CapnG said:
No, it isn't. A fake rolex is not a real rolex, no matter how accurate the counterfeit may be. It may be an excellent watch of remarkable quality and utterly indistinguishable from the original but it's still not the real thing by virtue of the very fact that it is a fake. The difference? Perspective.
It was a rhetorical question, I obviously don't consider a virtual reality system to be real. What I'm trying to illustrate is that human beings really have no standard of reality outside of their own perception to measure against. Therefore the keyboard you are typing on right at this moment could very well be within a computer simulation, and there is no way that you could know otherwise via your sensory apparatus.
I'm not claiming this to be the case, I think the "computer simulation" is too crude of an explanation of what is really going on. I'm trying to illustrate the countless assumptions that people generally have, and the countless things that are taken for granted.
People might cite something like the boiling point of mercury as an example of all the amazing things that we "know" about the world. But if one is honest he sees that only the things that are abstract and generally irrelevant to our personal lives and direct human interactions are able to be measured with any degree of precision. These little things are all named and meticulously catalogued, and we sit back and marvel at our own greatness and intelligence. All the while fumbling miserably in the real world, the world that actually matters to us.
It seems the closer and more relevant to us something is, the less accurately we are able to perceive and measure it. That creeps up to the foot of a great mystery in my opinion, there is something there that is huge and unknown.
CapnG said:
Let's take this back to hallucinogens for a second. Say your buddy takes some powerful hallucinogens and you don't. He starts freaking out and screaming about how the chairs are made of snakes. The chairs, in point of fact are not made of snakes but he's quite insistant and refuses to sit down. Is his interpretation of reality to be considered legitamite at this point? I don't think so.
This is not necessarily the experience one has when under the influence of a psychedelic. But you've accurately repeated the collectively agreed-upon assumption of the "psychedelic experience". I wonder where that assumption came from? Was it from your direct perception?
CapnG said:
So, as I said before, if you wish to stroll down this path feel free but I can't go there because once you start throwing around notions like "there is no reality" conversation basically ends and discussion becomes pointless. Personally, I think there's enough of reality as we judge it already that is unknown and essentially unknowable to us on a basic level (infrared, ultraviolet, infrasound, ultrasound, trace odours, etc) that we need not abandon what little we have.
I don't think at any point I said "there is no reality", I think you may have read into my statements. What I said rather, is that the reality collectively agreed upon is (in my opinion) not an accurate protrayal of what is objectively "out there".
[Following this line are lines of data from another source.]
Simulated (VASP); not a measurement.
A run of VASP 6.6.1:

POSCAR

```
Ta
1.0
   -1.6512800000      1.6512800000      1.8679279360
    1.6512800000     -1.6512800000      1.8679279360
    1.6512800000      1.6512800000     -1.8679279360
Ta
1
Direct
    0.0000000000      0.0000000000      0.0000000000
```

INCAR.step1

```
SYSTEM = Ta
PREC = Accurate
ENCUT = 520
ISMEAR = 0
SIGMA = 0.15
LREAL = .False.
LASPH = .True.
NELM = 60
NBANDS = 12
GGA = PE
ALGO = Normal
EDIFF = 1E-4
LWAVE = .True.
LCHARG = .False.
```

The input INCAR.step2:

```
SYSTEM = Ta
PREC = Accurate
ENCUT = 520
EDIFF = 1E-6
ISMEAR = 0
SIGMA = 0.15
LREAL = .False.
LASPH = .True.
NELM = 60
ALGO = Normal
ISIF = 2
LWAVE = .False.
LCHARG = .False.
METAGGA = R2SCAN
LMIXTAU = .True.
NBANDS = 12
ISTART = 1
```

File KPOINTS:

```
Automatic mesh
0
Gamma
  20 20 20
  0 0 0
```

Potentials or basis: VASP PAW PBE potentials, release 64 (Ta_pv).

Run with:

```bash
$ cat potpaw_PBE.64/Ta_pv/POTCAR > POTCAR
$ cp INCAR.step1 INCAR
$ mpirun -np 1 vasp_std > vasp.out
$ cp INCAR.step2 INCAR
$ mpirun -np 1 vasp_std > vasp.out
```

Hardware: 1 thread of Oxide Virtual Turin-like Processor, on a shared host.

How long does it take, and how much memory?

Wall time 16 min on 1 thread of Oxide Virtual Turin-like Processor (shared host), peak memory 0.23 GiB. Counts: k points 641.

And I do think that there is something objectively out there. I think it's something scary, however. It's a frightening thing to stray from the collective world-view, but to quote Robin Hood: "Faint hearts never won fair ladies".
In my opinion, part of the struggle to awaken is the struggle to break free of the blinders of beliefs and assumptions that have been imposed upon one by his culture. And those people in one's life who don't agree will try with all their might to drag that person back into the fold, because it intensifies one's own suffering to see another person inching towards the door. Much better that we all huddle together and dream the same dream.
Collective slavery is very comfortable. Ask anyone who bought that treadmill desk.
(I actually don't think we disagree too greatly on things, I think I just happened to luck out and got inspired to ramble by your comments.)